Source: Labour List UK

Andrew Marr Show

Theresa May:

  • On the meaningful vote going ahead: “Yes. We are going to hold the vote.” 15th or 14th January? “That sort of timing, yes.”
  • On progress with the EU, May is “still seeking assurances”.
  • On putting her deal to another Commons vote, May did not rule it out. If the deal is voted down this month: “We’re going to be in unchartered territory.”
  • On letting “the search for the perfect become the enemy of the good”, May warned there could be no Brexit.
  • On a fresh referendum: “In my view there should not be a second Brexit referendum.”
  • On elections and her leadership: “I’m not going to call a snap election, and I’m not going to be leading the party into the 2022 general election.”

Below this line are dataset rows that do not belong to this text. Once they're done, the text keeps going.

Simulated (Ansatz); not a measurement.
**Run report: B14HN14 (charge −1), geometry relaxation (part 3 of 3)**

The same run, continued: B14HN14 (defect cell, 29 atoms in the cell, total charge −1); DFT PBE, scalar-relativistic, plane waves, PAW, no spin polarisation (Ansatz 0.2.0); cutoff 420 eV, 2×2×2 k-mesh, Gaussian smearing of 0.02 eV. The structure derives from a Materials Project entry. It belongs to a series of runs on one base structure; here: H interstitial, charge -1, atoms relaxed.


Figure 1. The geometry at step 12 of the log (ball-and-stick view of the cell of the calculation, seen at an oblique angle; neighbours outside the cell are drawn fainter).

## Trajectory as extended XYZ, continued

Jonathan Ashworth, Shadow Health Secretary and Labour MP for Leicester South:

  • On the government’s 10-year NHS plan: “People are waiting longer under this Tory government because the Tories have been running down the NHS for nine years, starving it of cash, cutting it back, privatising elements of it, failing to get the staff we need… It doesn’t need 10 more years of the Tories.”
  • On Brexit: “We’re not enabling Brexit. We had a referendum… That’s the way the country voted.”
  • On May’s deal: “We are committed to voting against Theresa May’s Brexit deal. Goodness knows whether we’ll actually have a vote on it next week given the speculation in the newspapers again. It wouldn’t surprise me if that’s delayed.”
  • On another deal: “If that’s voted down, it’s incumbent on the government to come forward with alternative proposals and try to renegotiate.”

Ridge on Sunday

Chuka Umunna, Labour MP for Streatham and People’s Vote campaigner:

  • On getting a fresh EU referendum: “I am not going to be disingenuous and pretend that we have the numbers for a People’s Vote.”
  • On the meaningful vote going ahead: “If she doesn’t hold that vote, she arguably will have misled the House of Commons and there will be moves on a cross-party basis from the backbenches to ensure that the will of the House is tested.”
  • On the ballot paper for another referendum: Remain, plus “I do think that you have to have an option on that ballot paper that would please the likes of Peter Bone, that is a hard Brexit”, i.e. no deal. “I would say two or three [options]. I am pretty open minded about it.”
  • On May’s deal being put to a Commons vote several times: “I have consulted with the Clerks of the House of Commons on this – you cannot simply bring the same motion again and again and again… Even if you sought say to bring a different motion through changing one word, if in substance it is the same thing, under the rules of the House of Commons, you can’t just keep bringing it again and again and again.”

Barry Gardiner, Shadow International Trade Secretary and Labour MP for Brent North:

  • On the government’s 10-year NHS plan: “I would have more confidence in their 10-year plan if the five-year plan that they announced in 2014 had actually been delivered on.”
  • On an election: “That is the quickest way of getting a people’s vote – you can have a general election in four and a half weeks.”
  • On a fresh referendum: “It is the responsibility of government to try and unite the country, not to divide it.”
  • On Labour’s preferred Brexit outcome: “If we as a new incoming Labour government were to go to Europe without [May’s] red lines, we know that we could get a different, better deal and that’s what we want to try and achieve.”
  • On being able to strike trade deals as a member of a customs union: “We would have a customs union just like there is in Mercosur in South America where each individual sovereign nation is able to determine whether a trade agreement that they conclude jointly with other countries should go ahead or not.”

Pienaar’s Politics

Emily Thornberry, Shadow Foreign Secretary and Labour MP for Islington South and Finsbury:

  • On a fresh referendum: “It’s our policy that we go for a general election.” But Thornberry also said that if May were replaced by a hard Tory Brexiteer intent on leaving the EU without a deal, Labour would back another referendum.
  • On ‘people’s vote’ supporters: “Some people within the People’s Vote movement seem to think that their purpose is to slap the Labour Party around.”
  • On a vote of no confidence in the government: “We want to do things that are effective… We will be doing it when we expect to win it.”